ACCRA(AFP) – Ghana President John Dramani Mahama held a slim lead over presidential election rival Nana Akufo-Addo on Sunday with nearly all votes counted, local media said, adding he was the likely winner.
The stakes are especially high in a nation with a booming economy fuelled by a new and expanding oil industry. Ghana is also seeking to further burnish its credentials as a stable democracy in turbulent West Africa.
Privately owned Joy News television, based on provisional results from 261 of 275 districts, said Mahama had 50.03 percent and Akufo-Addo 48.05 percent.
The station added that “Mahama is the likely president-elect of Ghana” but the electoral commission had not made any declaration.
It based its finding on trends of already tallied votes in addition to an analysis of outstanding districts, it said. It also reported that turnout was at 81 percent.
There were a total of eight presidential candidates. A run-off vote will be held on December 28 if no candidate receives more than 50 percent.
Mahama, 54, of the National Democratic Congress, only took power in July, when his predecessor John Atta Mills died following an illness.
The 68-year-old Akufo-Addo of the New Patriotic Party, the son of a former president, lost by less than one percentage point in 2008.
Ghana’s presidential and parliamentary polls were held on Friday, but polling stations in some areas re-opened on Saturday after problems with a new biometric system and late delivery of materials led to delays.
Elections since the return to civilian rule in 1992 have seen both parties voted out of office, establishing Ghana’s democratic credentials in a region that has seen its share of rigged polls and coups.
Ghana is also a top exporter of cocoa and gold, with economic growth of 14 percent in 2011. Eight percent growth is expected for 2012 and 2013.
How to spend Ghana’s newfound oil money has been a key issue. Mahama has advocated a large investment in infrastructure, while Akufo-Addo has promoted his signature policy of free secondary education.
Observers from the Economic Community of West African States (ECOWAS), a 15-nation regional body, said Saturday that “in the main, the electoral process was peaceful and transparent.”
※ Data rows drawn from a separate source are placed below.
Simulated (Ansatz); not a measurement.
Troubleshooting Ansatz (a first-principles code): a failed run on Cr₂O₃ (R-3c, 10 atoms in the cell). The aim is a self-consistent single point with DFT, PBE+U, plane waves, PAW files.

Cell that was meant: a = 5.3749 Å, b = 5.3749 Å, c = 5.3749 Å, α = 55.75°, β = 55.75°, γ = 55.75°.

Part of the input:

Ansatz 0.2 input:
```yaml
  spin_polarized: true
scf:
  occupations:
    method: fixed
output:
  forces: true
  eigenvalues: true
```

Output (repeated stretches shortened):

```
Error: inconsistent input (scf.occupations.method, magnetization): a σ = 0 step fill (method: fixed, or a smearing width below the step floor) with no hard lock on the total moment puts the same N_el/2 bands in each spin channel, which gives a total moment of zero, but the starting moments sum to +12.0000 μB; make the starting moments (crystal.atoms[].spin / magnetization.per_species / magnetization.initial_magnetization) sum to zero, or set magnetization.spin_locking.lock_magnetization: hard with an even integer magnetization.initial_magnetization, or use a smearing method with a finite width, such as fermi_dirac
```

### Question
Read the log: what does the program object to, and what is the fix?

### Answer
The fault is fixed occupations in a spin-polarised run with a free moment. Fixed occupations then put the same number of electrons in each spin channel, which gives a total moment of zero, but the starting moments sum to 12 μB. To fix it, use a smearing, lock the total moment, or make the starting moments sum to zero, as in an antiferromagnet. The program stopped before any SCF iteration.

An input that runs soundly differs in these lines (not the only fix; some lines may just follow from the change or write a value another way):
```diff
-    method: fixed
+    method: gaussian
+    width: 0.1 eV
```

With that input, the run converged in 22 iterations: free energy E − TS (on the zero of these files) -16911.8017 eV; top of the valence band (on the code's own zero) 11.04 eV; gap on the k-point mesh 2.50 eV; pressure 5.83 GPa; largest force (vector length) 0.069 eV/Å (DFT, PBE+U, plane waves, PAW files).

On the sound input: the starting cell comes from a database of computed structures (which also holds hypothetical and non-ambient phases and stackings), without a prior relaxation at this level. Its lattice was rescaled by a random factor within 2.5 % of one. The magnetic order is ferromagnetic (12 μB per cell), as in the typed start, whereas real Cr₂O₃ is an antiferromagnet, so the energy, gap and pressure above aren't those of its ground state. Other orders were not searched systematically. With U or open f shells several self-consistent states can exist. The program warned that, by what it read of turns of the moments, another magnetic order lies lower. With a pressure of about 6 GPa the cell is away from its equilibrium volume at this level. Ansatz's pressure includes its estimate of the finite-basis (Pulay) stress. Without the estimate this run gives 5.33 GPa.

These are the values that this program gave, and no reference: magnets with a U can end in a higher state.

On the first day of the election on Friday, voting went smoothly in many areas, but a new biometric system requiring electronic fingerprints broke down in certain districts, resulting in long lines and frustration.
Materials arriving late also caused some polling stations to open far behind schedule.
In areas affected by the two issues, election officials ordered polling stations to extend voting into a second day.
Saturday was largely calm, but in the afternoon authorities fired tear gas to disperse a crowd of more than 100 people who burnt rubbish in the streets of a neighbourhood in the capital Accra.
The protesters were angry over rumours of vote-rigging. No evidence of rigging has emerged.
Ghana has had five elections since military rule ended in 1992, but the stakes are seen as higher this time, as commercial oil production that began in 2010 is set to expand.